Holistic view for Data-Driven Decision Making Projects using the Exploded View to manage the Data Science Lifecycle
In today's data-driven world, businesses and organisations rely on data science to make critical decisions. However, with the large number of new aspects within a data science project, it can be challenging to know where to start and how to ensure the important aspects to realise a successful project is covered. In this article, we will explore how to approach projects specific to the data science lifecycle with the Exploded View model, from defining the problem to deploying the solution and under consideration of a holistic-organisational view.
The Exploded View model ensures that the deeper contexts and challenges of digitalisation are made visible and comprehensible for all stakeholders in the company. It allows us to discuss, address and agree on specific tasks within our data science project. But other tools are used to create a detailed view: e.g. Data Value Proposition Canvas, ROI Assessment or the Standard Process for the Data Science Lifecycle, etc. The Exploded View is a great tool that helps us to model a holistic view for our data-driven use cases along all aspects within the company in six layers:
If you are interested in the Exploded View, you will find more information in our white paper.
While the first three layers are unique for each use case and organisation, there are general aspects (entities) of a data science project for the other three layers that provide a guidance to approach such use cases. We will discover these aspects in the following. The figure below shows an overview while the single entities will be explained in more detail afterwards.

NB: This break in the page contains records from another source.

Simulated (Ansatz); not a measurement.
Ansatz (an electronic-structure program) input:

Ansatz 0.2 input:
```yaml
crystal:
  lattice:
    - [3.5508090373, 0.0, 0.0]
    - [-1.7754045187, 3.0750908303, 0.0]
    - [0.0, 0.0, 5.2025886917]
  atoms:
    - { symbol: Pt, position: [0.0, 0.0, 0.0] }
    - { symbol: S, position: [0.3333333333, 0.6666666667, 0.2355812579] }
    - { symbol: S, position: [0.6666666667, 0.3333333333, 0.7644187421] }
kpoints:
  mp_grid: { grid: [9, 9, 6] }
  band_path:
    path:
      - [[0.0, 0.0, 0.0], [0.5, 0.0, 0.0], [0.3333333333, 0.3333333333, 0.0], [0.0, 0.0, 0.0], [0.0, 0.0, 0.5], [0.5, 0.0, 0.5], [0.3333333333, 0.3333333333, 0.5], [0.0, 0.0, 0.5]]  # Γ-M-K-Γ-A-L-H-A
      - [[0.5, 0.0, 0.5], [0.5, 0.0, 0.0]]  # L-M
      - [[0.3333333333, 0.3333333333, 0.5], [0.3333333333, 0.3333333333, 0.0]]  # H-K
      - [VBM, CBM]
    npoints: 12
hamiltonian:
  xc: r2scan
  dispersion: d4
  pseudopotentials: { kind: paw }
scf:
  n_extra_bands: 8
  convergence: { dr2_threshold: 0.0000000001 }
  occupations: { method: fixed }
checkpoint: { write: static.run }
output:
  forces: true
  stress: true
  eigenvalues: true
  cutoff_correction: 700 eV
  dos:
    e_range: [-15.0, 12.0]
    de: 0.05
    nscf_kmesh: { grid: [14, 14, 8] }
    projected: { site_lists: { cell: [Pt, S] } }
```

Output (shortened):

Holistic view for data-driven decision making projects
As described, the performance layer gives an overview of all relevant processes that we need to consider for a data science use case. In the following, we will look at the three most important ones (Data Value Story, ROI Assessment, Data Science Lifecycle standard process), knowing that the list is not limited to those.
Elevator Pitch Data Value Story
Approaching any given use case from a business perspective, the most important question to answer is what the expected value is. We can define Data Value Story tools like the Data Value Proposition Canvas to clarify the following questions:
What are the gains and pains?
What is the target, what are the results?
What is the desired data product/service?
How does the data product/service relieve the pains or create the gains?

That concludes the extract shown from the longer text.